Mexico’s Frida Escobedo is the youngest architect to receive the prestigious commission. It will bring her the wider audience she deserves
“Architecture is always the ruin of its own idea,” says Frida Escobedo. I like this. Most architectural talk is so relentlessly promotional, optimistic and optimising, convinced of its own ability to change everything, so unable to acknowledge, as other art forms do, the existence of doubt or shades of light and dark, that it’s refreshing to hear the honest truth. “From the moment you draw it, architecture is a projection of what is going to happen in the future,” as she also says, but it’s an inaccurate one, subject to events beyond the designer’s control.
It is “always incomplete”; architecture, despite its apparent fixity, is always being changed by people who use it and perceive it, which is what makes it interesting. This thinking leads, in terms of Escobedo’s built output, to a series of projects with no obviously unifying style, sometimes possessing a certain looseness, an insouciance to the boundaries between what is found – building materials, existing structures – and the new, authored creation of an architect. Temporary installations and pavilions have made up much of her work. It has some of the properties of art.
Later this month, her version of the Serpentine Gallery’s annual pavilion will open in Kensington Gardens, London. At 39, Escobedo is the youngest architect to be honoured with this commission. Here, she will use walls of stacked-up British roof tiles to create a “porous” enclosure, half-open and half-roofed, “an intimate public space” within the expanse of the park, with light and breeze entering through the gaps between the tiles. A slightly curved ceiling in mirror-polished stainless steel, as smooth as the tiles are rough, will give them an additional and more rarefied existence as reflections.

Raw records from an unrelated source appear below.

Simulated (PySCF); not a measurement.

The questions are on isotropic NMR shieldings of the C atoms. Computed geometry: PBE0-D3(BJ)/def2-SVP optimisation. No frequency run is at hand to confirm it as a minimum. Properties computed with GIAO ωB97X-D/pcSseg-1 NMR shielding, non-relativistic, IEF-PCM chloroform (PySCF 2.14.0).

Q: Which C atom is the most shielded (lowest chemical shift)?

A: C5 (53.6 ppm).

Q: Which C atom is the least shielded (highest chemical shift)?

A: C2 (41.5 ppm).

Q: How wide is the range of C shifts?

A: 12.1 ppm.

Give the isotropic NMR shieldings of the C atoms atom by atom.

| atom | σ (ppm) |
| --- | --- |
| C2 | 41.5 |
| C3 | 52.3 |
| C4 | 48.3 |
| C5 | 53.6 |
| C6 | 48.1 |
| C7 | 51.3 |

In a shallow pool, a thin film of water will “come and go, like a shoreline”, adding another layer of reflectivity. Escobedo’s approach is, she says, not about the look of the architectural object, but “how you feel inside the space, how you go about it in the moment”. It is designed for the “very specific space and time” of the Serpentine’s lawn in summer, but is also for the future in which, like previous pavilions, it will be sold to private collectors. Since “we don’t know where it’s going”, the design “can absorb locality no matter where it is”. It can carry snow nicely, for example, or have vines growing up it.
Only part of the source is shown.